2010-12-29 08:33, Andrew Dunbar skrev:
I've thought a lot about this too. It certainly is not any type of standard grammar. But on the other hand it is a pretty common kind of nonstandard grammar. I call it a "recursive text replacement grammar".
Perhaps this type of grammar has some useful characteristics we can discover and document. It may be possible to follow the code flow and document each text replacement in sequence as a kind of parser spec rather than trying and failing again to shoehorn it into a standard LALR grammar.
If it is possible to extract such a spec it would then be possible to implement it in other languages.
Some research may even find that is possible to transform such a grammar deterministically into an LALR grammar...

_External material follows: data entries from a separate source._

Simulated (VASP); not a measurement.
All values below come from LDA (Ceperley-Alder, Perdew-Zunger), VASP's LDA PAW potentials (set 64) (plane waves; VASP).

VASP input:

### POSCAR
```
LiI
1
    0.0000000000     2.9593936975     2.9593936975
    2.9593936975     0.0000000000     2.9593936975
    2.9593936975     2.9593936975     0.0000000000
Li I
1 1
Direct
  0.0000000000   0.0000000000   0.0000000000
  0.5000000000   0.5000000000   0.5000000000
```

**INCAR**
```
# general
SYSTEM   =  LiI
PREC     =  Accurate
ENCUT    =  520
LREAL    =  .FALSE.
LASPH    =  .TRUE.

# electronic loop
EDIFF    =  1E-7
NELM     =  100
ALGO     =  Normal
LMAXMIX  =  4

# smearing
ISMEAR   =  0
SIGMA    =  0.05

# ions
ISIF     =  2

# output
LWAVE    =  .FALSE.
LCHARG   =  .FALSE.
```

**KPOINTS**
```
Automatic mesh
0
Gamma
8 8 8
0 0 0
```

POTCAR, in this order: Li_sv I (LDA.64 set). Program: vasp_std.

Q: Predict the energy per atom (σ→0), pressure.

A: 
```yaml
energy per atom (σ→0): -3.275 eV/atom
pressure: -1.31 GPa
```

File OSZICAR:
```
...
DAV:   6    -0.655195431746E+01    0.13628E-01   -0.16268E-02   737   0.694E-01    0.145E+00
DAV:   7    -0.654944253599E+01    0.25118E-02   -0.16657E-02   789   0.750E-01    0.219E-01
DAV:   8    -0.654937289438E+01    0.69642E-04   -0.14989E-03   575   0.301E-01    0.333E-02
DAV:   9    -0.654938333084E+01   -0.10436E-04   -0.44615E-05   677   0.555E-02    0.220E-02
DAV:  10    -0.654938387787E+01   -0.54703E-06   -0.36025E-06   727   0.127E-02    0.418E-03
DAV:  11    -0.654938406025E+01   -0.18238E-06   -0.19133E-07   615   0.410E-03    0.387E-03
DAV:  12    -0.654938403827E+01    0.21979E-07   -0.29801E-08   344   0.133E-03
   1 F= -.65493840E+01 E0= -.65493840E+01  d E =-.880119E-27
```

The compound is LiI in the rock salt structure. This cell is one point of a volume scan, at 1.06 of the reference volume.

But even if not I'm certain it would demysitfy what happens in the parser so that problems and edge cases would be easier to locate.
From my experience of implementing a wikitext parser, I would say that
it might be possible to transform wikitext to a token stream that is possible to parse with a LALR parser. My implementation (http://svn.wikimedia.org/svnroot/mediawiki/trunk/parsers/libmwparser) uses Antlr (which is an LL parser generator) and only rely on context sensitive parsing (Antlr's semantic predicates) for parsing apostrophes (bold and italics), and this might be possible to solve in a different way. The rest of the complex cases are handled by the lexical analyser that produce a well behaving token stream that can be relatively straightforwardly parsed.
My implementation is not 100% compatible, but I think that a 100% compatible parser is not desirable since the most exotic border cases would probably be characterized as "bugs" anyway (e.g. [[Link|<table class="]]">). But I think that the basic idea can be used to produce a sufficiently compatible parser.
Best Regards,
/Andreas